Patchwork [v5,10/12] rdma: introduce capability x-rdma-pin-all

login
register
mail settings
Submitter mrhines@linux.vnet.ibm.com
Date April 21, 2013, 9:17 p.m.
Message ID <1366579081-6857-11-git-send-email-mrhines@linux.vnet.ibm.com>
Download mbox | patch
Permalink /patch/238262/
State New
Headers show

Comments

mrhines@linux.vnet.ibm.com - April 21, 2013, 9:17 p.m.
From: "Michael R. Hines" <mrhines@us.ibm.com>

This capability allows you to disable dynamic chunk registration
for better throughput on high-performance links.

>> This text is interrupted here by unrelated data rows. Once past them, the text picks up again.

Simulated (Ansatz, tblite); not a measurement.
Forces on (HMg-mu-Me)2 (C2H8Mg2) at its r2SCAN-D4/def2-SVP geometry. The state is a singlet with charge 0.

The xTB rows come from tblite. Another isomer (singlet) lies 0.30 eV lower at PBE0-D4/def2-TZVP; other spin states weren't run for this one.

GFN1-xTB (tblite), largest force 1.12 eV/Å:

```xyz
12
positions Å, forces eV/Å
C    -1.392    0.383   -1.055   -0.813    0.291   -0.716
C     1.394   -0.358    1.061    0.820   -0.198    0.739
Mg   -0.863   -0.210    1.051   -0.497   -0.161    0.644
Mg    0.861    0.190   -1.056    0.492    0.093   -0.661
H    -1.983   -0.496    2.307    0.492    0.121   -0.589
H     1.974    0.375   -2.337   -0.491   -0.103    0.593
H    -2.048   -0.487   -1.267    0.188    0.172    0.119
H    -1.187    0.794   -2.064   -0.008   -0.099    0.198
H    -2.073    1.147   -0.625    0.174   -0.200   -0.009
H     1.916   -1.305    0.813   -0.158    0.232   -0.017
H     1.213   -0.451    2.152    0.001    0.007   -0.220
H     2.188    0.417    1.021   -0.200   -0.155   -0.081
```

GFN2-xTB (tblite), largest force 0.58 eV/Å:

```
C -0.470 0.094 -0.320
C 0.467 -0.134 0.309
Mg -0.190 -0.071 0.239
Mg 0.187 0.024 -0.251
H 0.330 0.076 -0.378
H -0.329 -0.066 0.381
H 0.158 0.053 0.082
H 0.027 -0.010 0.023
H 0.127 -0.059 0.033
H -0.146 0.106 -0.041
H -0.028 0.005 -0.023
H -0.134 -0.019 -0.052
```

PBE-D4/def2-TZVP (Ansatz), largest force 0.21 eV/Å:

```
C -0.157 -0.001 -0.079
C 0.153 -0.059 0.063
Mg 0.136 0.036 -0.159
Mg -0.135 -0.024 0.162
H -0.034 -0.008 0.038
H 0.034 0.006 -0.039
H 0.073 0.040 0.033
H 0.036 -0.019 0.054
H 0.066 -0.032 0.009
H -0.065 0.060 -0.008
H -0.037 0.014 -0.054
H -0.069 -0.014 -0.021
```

For example, using an 8GB RAM virtual machine with all 8GB of memory in
active use and the VM itself is completely idle using a 40 gbps infiniband link:

1. x-pin-all disabled total time: approximately 7.5 seconds @ 9.5 Gbps
2. x-pin-all enabled total time: approximately 4 seconds @ 26 Gbps

These numbers would of course scale up to whatever size virtual machine
you have to migrate using RDMA.

Enabling this feature does *not* have any measurable affect on
migration *downtime*. This is because, without this feature, all of the
memory will have already been registered already in advance during
the bulk round and does not need to be re-registered during the successive
iteration rounds.

Signed-off-by: Michael R. Hines <mrhines@us.ibm.com>
---
 include/migration/migration.h |    2 ++
 migration.c                   |    9 +++++++++
 qapi-schema.json              |    7 ++++++-
 3 files changed, 17 insertions(+), 1 deletion(-)
Eric Blake - April 22, 2013, 8:24 p.m.
On 04/21/2013 03:17 PM, mrhines@linux.vnet.ibm.com wrote:
> From: "Michael R. Hines" <mrhines@us.ibm.com>
> 
> This capability allows you to disable dynamic chunk registration
> for better throughput on high-performance links.
> 
> For example, using an 8GB RAM virtual machine with all 8GB of memory in
> active use and the VM itself is completely idle using a 40 gbps infiniband link:
> 
> 1. x-pin-all disabled total time: approximately 7.5 seconds @ 9.5 Gbps
> 2. x-pin-all enabled total time: approximately 4 seconds @ 26 Gbps

Naming here doesn't match the actual bit name; but it is obvious enough
to know what you meant.

Thanks for doing this, by the way - the default-to-disabled is a bit
nicer to manage from libvirt's perspective.

> 
> These numbers would of course scale up to whatever size virtual machine
> you have to migrate using RDMA.
> 
> Enabling this feature does *not* have any measurable affect on
> migration *downtime*. This is because, without this feature, all of the
> memory will have already been registered already in advance during
> the bulk round and does not need to be re-registered during the successive
> iteration rounds.
> 
> Signed-off-by: Michael R. Hines <mrhines@us.ibm.com>
> ---
>  include/migration/migration.h |    2 ++
>  migration.c                   |    9 +++++++++
>  qapi-schema.json              |    7 ++++++-
>  3 files changed, 17 insertions(+), 1 deletion(-)


> +++ b/qapi-schema.json
> @@ -602,10 +602,15 @@
>  #          This feature allows us to minimize migration traffic for certain work
>  #          loads, by sending compressed difference of the pages
>  #
> +# @x-rdma-pin-all: (since 1.5) Controls whether or not the entire VM memory footprint is 

Trailing whitespace, and line longer than 80 columns.  You ought to
rewrap this, and make sure it passes checkpatch.pl.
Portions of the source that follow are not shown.